The Battle of Silva Arsia was a battle in 509 BC between the republican forces of ancient Rome and Etruscan forces of Tarquinii and Veii led by the deposed Roman king Lucius Tarquinius Superbus ("Tarquin the Proud"). It resulted in victory to the nascent Roman Republic.

Battle of Silva Arsia
Part of the Roman–Etruscan Wars
Datec. 509 BC
maybe near the Silva Arsia, which was maybe a forest nearby Rome?

Roman victory

  • Defeat of monarchist forces and maintenance of Republican government.
Roman Republic Tarquinii
Commanders and leaders
Lucius Junius Brutus  
Publius Valerius Publicola
Lucius Tarquinius Superbus
Aruns Tarquinius  

Everything that is known of this battle is from the Roman historian Livy, writing centuries after the event around 27–25 BC. The stories of the Tarquin dynasty and the founding of the Roman Republic are legendary to a large degree, and it is unknown how closely traditions of the 1st-century BC era matched the actual history. Book 2 of The History of Rome recounts beliefs about how Tarquin the Proud was expelled and his attempts to return with an allied army of Etruscans. Livy also includes a duel to the death fought between Roman consul Lucius Junius Brutus and Tarquin's son Aruns, in which both died spearing the other. He does not say where precisely the battle took place, but does say that the Roman god Silvanus made a prophecy of Roman victory in the Silva Arsia (Arsian forest), a place of unknown location but presumably on the border of Rome's territory and Veii's territory.

The battle was one of a number of attempts by Tarquin to regain the throne. It can also be seen as part of the Roman-Etruscan Wars, a series of conflicts between the Etruscan cities and the expanding Roman state.



In 509 BC, the Roman monarchy was overthrown and the Roman Republic was established with the election of the first consuls. The deposed king, Lucius Tarquinius Superbus, whose family originated from Tarquinii in Etruria, garnered the support of the Etruscan cities of Veii and Tarquinii, recalling to the former their regular losses of war and of land to the Roman state, and to the latter his family ties.[citation needed]



The armies of the two cities followed Tarquin to battle, and the Roman consuls led the Roman army to meet them, with Publius Valerius commanding the Roman infantry and Lucius Junius Brutus the equites. Similarly, the king commanded the Etruscan infantry, and his son Aruns had command of the cavalry.[citation needed]

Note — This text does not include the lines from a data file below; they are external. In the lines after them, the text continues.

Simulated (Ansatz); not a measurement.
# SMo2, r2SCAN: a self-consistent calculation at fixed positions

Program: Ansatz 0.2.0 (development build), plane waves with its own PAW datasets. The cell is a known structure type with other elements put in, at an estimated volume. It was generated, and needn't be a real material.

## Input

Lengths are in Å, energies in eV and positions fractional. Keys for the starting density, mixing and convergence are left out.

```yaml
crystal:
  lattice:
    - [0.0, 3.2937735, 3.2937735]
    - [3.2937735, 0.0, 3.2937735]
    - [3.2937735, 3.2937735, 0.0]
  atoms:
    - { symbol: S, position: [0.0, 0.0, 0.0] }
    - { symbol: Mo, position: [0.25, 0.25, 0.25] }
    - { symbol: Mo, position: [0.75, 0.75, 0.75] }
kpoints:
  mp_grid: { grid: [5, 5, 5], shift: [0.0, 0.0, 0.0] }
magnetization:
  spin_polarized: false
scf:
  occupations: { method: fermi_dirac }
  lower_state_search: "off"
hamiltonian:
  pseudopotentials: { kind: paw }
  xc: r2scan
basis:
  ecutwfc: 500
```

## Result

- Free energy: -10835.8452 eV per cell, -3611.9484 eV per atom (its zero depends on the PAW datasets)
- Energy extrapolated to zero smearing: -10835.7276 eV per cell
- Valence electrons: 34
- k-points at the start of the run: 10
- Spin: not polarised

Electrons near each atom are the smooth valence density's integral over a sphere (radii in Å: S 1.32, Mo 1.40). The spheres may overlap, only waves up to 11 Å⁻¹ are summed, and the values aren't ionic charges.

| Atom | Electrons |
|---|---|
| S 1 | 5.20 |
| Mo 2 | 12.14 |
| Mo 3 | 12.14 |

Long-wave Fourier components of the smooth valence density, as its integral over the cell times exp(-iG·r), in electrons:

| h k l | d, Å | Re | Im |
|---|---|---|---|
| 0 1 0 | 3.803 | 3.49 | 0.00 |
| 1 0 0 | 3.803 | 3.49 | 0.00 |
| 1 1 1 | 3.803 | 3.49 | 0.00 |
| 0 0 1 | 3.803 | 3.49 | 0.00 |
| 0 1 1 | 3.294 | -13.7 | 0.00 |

The cavalry first joined battle and Aruns, having spied from afar the lictors, and thereby recognising the presence of a consul, soon saw that Brutus was in command of the cavalry. The two men, who were cousins, charged each other, and speared each other to death. The infantry also soon joined the battle, the result being in doubt for some time. The right wing of each army was victorious, the army of Tarquinii forcing back the Romans, and the Veientes being routed. However the Etruscan forces eventually fled the field, the Romans claiming the victory.[1] According to Plutarch the battle was said to have been fought on the last day of February.



On the night after the battle, Livy reports that a voice believed to be the spirit of Silvanus was heard to come from the nearby forest, saying "more of the Etrurians by one had fallen in the battle; that the Roman was victorious in the war".[2]

The consul Valerius collected the spoils of the routed Etruscans. He returned to Rome to celebrate a triumph which, according to the Fasti Triumphales, took place on 1 March 509 BC. The funeral of Brutus was carried out by Valerius with great magnificence.[2][3]

Livy writes that later in 509 BC Valerius returned to fight the Veientes. It is unclear whether this was continuing from the Battle of Silva Arsia, or was some fresh dispute. It is also unclear what happened in this dispute.[4]